Martin Kramer: Turn the Middle East Democratic? Forget It
George Bush took an unequivocal stand on the Arab democracy debate, in a speech to the National Endowment for Democracy:
Time after time, observers have questioned whether this country, or that people, or this group, are "ready" for democracy--as if freedom were a prize you win for meeting our own Western standards of progress. In fact, the daily work of democracy itself is the path of progress....The United States has adopted a new policy, a forward strategy of freedom in the Middle East. This strategy requires the same persistence and energy and idealism we have shown before. And it will yield the same results.
I guess he was talkin' to me, because I've been one of those doubting Thomases. I laid out the counter-case to the President's in an address I delivered last year: Should America Promote a Liberal, Democratic Middle East? My answer: at its peril.
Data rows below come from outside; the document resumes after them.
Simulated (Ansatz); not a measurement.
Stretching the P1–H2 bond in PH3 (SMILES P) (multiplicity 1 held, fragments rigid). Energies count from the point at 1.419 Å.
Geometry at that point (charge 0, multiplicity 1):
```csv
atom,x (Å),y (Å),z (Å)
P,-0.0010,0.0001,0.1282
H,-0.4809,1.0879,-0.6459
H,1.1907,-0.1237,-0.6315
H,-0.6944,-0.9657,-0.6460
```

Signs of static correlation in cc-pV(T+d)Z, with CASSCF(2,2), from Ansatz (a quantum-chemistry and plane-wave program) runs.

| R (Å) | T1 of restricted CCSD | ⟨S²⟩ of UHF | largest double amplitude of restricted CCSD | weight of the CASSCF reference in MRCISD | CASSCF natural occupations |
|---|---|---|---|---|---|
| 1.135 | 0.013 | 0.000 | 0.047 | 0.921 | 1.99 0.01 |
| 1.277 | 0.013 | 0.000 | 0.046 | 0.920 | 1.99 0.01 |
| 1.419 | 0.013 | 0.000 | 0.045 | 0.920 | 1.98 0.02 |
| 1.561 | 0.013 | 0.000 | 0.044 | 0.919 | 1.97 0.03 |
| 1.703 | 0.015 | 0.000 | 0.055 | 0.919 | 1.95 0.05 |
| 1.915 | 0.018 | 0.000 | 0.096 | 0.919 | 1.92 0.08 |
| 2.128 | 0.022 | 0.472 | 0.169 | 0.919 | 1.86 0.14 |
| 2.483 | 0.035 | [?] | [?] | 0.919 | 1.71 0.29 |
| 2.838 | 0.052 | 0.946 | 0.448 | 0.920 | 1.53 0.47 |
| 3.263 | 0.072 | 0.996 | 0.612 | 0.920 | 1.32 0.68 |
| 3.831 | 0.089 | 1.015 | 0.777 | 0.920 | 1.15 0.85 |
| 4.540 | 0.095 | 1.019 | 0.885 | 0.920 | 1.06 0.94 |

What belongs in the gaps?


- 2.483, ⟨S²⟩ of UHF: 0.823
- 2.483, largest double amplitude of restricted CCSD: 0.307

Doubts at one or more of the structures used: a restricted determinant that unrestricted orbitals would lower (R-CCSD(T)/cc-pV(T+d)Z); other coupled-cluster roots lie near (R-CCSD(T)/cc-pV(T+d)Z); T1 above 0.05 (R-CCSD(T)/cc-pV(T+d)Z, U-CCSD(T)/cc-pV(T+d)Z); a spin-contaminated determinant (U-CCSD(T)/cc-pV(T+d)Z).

A lot of the press coverage compares the President's idealism to Ronald Reagan's. An analysis in the Washington Post called it "Reaganism distilled, the 150-proof stuff." Frankly, the President's speech reminded me more of Jimmy Carter's human rights idealism, with its heavy overtones of missionary purpose. At the end of the day, Carter's human rights diplomacy in the Middle East undermined only one regime: the Shah's. The result was not a net gain for human rights or U.S. interests.
I know a few of the new missionaries, and I wish them well. I hope they've thought out what the "new policy" means in practical terms, especially regarding countries like Egypt, Jordan, and Saudi Arabia. Their rulers are likely to feel its impact long before the despots of Syria and Iran do. And whatever their "Plan A," I would urge them to start working now on "Plan B." They just might need it--sooner than they think.